Easily manage all your data destinations and decide which destinations are safe and which are not.
In Workspace, you can manage automatically-detected destinations (such as external devices, printers, websites, network paths, or e-mail domains) to which data was transferred in the last 30 days. You can save these destinations either as Untrusted or Safe and use them in policies for more granular control.
Workspace management is based on a simple system with 3 columns:
You can drag-and-drop destinations to move them between columns, add destinations into existing groups, and create new groups. The order of destinations within columns does not represent priority, so you can order them as you want.
Unassigned destinations
Your “inbox” with destinations that were auto-detected in the last 30 days.
Decide which destinations you want to control via policies and save them either as Safe or Untrusted by drag-and-dropping them into their respective column.
You can also apply policies specifically to selected destination groups.
Use the Unassigned destinations search bar to find specific destinations.
Untrusted destinations
Destinations that are not part of a secure company perimeter, and you need to control them in a specific way. Items added here can be controlled by granular data policies.
Example: A company blocks uploads of files to all websites. The marketing department, however, needs to upload various media to their online content management system.
When the blog URL (e.g. blog.company.com) is detected and appears under Unassigned destinations, the admin can move it to Untrusted destinations and create a new specific data policy for the Marketing team, for whom upload to blog.company.com is allowed.
Safe destinations
Trusted destinations that are part of a secure company perimeter (e.g. company emails or emails of business partners, a file share within company intranet, company USBs, etc.). Items added here can be easily added as exceptions within data policies.

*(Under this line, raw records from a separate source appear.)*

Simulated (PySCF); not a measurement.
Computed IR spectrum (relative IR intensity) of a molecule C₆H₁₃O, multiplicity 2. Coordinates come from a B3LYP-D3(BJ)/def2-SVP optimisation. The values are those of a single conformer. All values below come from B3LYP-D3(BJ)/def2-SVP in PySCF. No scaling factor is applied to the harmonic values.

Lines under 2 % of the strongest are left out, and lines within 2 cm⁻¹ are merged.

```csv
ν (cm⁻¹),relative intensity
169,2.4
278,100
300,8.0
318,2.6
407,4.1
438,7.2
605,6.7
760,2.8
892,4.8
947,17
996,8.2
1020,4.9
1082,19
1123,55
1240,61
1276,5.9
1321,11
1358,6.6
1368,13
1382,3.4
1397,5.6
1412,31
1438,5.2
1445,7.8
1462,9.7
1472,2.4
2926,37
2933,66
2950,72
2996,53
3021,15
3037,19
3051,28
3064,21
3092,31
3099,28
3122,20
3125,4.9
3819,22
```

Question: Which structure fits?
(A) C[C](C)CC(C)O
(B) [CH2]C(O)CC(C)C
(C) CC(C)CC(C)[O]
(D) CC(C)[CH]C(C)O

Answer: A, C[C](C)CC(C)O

It is best practice to assign company devices and domains into Safe destinations.
Example: A company has an “Block non-company USB drives” policy that allows file transfer to company USBs (since they are considered safe), but blocks transfers to all other USBs.
When a new company USB is used for the first time, it will appear in Unassigned destinations. The admin can then move it to Safe destinations, and the “Block non-company USB drives” policy will start applying to it.